IN RE: Anthony UTTINGER, Petitioner, v. Glenn GOORD, as Commissioner of the New York State Department of Correctional Services, Respondent.

Decided: June 28, 2001

Before:  CARDONA, P.J., PETERS, SPAIN, MUGGLIN and ROSE, JJ. Anthony Uttinger, Attica, petitioner in person. Eliot Spitzer, Attorney-General (Wayne L. Benjamin of counsel), Albany, for respondent.

Proceeding pursuant to CPLR article 78 (transferred to this Court by order of the Supreme Court, entered in Albany County) to review a determination of respondent which found petitioner guilty of violating a prison disciplinary rule.
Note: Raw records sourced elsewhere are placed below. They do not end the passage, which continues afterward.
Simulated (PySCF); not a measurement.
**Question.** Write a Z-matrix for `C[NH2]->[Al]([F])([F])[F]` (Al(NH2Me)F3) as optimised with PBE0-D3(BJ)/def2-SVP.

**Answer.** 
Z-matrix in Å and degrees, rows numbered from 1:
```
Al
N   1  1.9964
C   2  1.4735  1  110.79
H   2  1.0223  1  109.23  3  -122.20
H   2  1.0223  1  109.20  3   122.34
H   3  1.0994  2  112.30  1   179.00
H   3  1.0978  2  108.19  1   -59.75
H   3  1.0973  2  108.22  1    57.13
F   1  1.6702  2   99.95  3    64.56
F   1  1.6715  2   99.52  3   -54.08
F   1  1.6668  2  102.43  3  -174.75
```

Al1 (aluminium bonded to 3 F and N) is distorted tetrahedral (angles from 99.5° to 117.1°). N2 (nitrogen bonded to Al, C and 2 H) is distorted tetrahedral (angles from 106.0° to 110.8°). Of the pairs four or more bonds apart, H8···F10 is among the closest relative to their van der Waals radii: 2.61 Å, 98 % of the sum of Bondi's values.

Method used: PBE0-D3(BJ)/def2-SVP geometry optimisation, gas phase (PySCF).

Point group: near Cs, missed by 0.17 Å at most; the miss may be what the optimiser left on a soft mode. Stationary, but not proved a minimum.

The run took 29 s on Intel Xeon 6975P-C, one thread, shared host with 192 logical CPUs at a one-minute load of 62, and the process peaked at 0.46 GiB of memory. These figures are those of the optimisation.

Petitioner was found guilty of violating the prison disciplinary rule prohibiting the use of controlled substances after a sample of his urine twice tested positive for the presence of opiates.   To the extent that petitioner raises a substantial evidence issue herein, we find that the misbehavior report, together with the positive results of the urinalysis tests and the testimony adduced at the hearing, constitute substantial evidence to support the charge of drug use (see, Matter of Harris v. Goord, 273 A.D.2d 599, 710 N.Y.S.2d 550, lv. dismissed 95 N.Y.2d 917, 719 N.Y.S.2d 645, 742 N.E.2d 120).   Moreover, contrary to petitioner's contention, the chain of custody for petitioner's urine sample was sufficiently documented and a proper foundation was laid for the Hearing Officer's reliance on the positive test results (see, Matter of Perez v. Goord, 274 A.D.2d 706, 711 N.Y.S.2d 217;  Matter of Harris v. Goord, supra).   Any minor clerical errors on the forms were sufficiently explained during the hearing (see, Matter of Garcia v. Goord, 272 A.D.2d 694, 709 N.Y.S.2d 452;  Matter of Foust v. Goord, 262 A.D.2d 904, 694 N.Y.S.2d 489).   Finally, the record is devoid of any indication that the Hearing Officer was biased or that the outcome of the hearing flowed from any such bias (see, Matter of Harris v. Goord, 268 A.D.2d 933, 702 N.Y.S.2d 676).   Petitioner's remaining contentions, to the extent preserved, have been examined and found to be without merit.

ADJUDGED that the determination is confirmed, without costs, and petition dismissed.